The incident off North Korea's east coast Sunday highlighted the role of the communist air force in the standoff over its efforts to develop nuclear weapons. Analysts believe the North is staging provocative acts to push the United States into talks on a nonaggression treaty and economic handouts.

Debate about the military threat from North Korea usually focuses on its huge conventional ground force, its chemical arms, its large stock of missiles and possibly one or two nuclear weapons. The air force has as many as 1,600 planes, but most are based on old Russian and Chinese designs from the 1950s and 1960s. North Korea does not manufacture airplanes.

"They have a lot of stuff that should be in military museums," said Patrick Garrett, an analyst at GlobalSecurity.org, an Alexandria, Va.-based research center on security issues.

A lack of fuel allows North Korean pilots only a fraction of the flying time enjoyed by South Korean military pilots and American air crews deployed in the South. It's possible, however, that the North Koreans are conducting simulator work on the ground to compensate for little experience in the air.

Larry Wortzel, a former military attache at the U.S. Embassy in Beijing, said he believed the North Korean air force and the rest of the military rely heavily on fuel from China, a traditional ally.

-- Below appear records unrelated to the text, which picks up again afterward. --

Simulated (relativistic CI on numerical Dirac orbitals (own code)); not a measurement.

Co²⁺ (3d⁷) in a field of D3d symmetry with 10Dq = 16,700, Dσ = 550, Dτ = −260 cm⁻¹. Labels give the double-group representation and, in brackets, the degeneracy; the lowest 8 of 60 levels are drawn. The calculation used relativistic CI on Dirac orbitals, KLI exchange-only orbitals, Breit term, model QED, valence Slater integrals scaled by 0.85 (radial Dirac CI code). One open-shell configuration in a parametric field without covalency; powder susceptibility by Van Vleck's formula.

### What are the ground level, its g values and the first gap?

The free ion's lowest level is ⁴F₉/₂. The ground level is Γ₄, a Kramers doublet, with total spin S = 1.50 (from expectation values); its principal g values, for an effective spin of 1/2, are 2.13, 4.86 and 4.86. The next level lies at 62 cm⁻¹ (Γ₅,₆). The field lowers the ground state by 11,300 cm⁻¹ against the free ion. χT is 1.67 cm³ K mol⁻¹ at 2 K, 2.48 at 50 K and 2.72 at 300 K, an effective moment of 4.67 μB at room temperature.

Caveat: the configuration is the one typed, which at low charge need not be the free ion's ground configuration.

"The Chinese are really helping them out," said Wortzel, now head of Asian studies at the Heritage Foundation, a research center in Washington.

Two of the four North Korean fighters that intercepted the U.S. Air Force RC-135S reconnaissance plane were MiG-29s, the best of the North's estimated 600 combat aircraft and roughly equivalent to the American F-16 fighter in capability.

"They were probably tickled to death to be out on this mission because it gave them significant flying time," said Bruce Bennett, an analyst at the Santa Monica, Calif.-based Rand Corporation.

The North Korean fighters illuminated the U.S. plane with targeting radar, but there was no hostile fire, the Pentagon said. The U.S. plane broke off its mission and returned to its base in Japan.

Bennett described the MiG-29 as the "flagship" of the North Korean air force, which has about 20 of the Soviet-made planes, a fraction of the 150 F-16s owned by South Korea. The North upgraded its air power in the 1980s with Soviet help, but much of its equipment is virtually obsolete.

Jets such as the MiG-21 and MiG-23 form the backbone of the North Korean air force. On Feb. 20, a North Korean MiG-19 warplane crossed over the South's western sea border, but quickly retreated after South Korean jets flew to the area. It was the first such intrusion since 1983.

Also in 1983, a North Korean pilot defected by flying his MiG-19 across the border into South Korea. Another pilot did the same in 1996, arriving in a helmet that was at least 30 years old and wearing cotton cloth in place of socks. The dismal state of the elite officer's equipment was a sign of the North's economic difficulties.

Wortzel said that while North Korean pilots are capable of interceptions and firing missiles, they would not fare well in aerial combat with American planes. They would also have trouble dodging missiles that lock onto their craft, he said.

North Korea also has Soviet-made, An-2 transport planes that could fly low to avoid radar and insert special operations forces into South Korea, according to Southern intelligence reports.

The head of the air force is 56-year-old Oh Kum Chul, a three-star general, according to South Korea's Unification Ministry.

North Korean air bases are concentrated around Pyongyang for defense of the capital, and near the heavily militarized border with South Korea, just minutes of flying time from the South Korean capital of Seoul.

North Korea is believed to have many underground shelters for its aircraft, and could use paved highways as airstrips and park planes under overpasses in the event of war.

Air defense systems are plentiful, if rudimentary. Communist military planners probably recall the fate of their air force in the 1950-53 Korean War, when U.S. combat aircraft quickly dominated the skies and bombers pounded North Korean cities and military installations.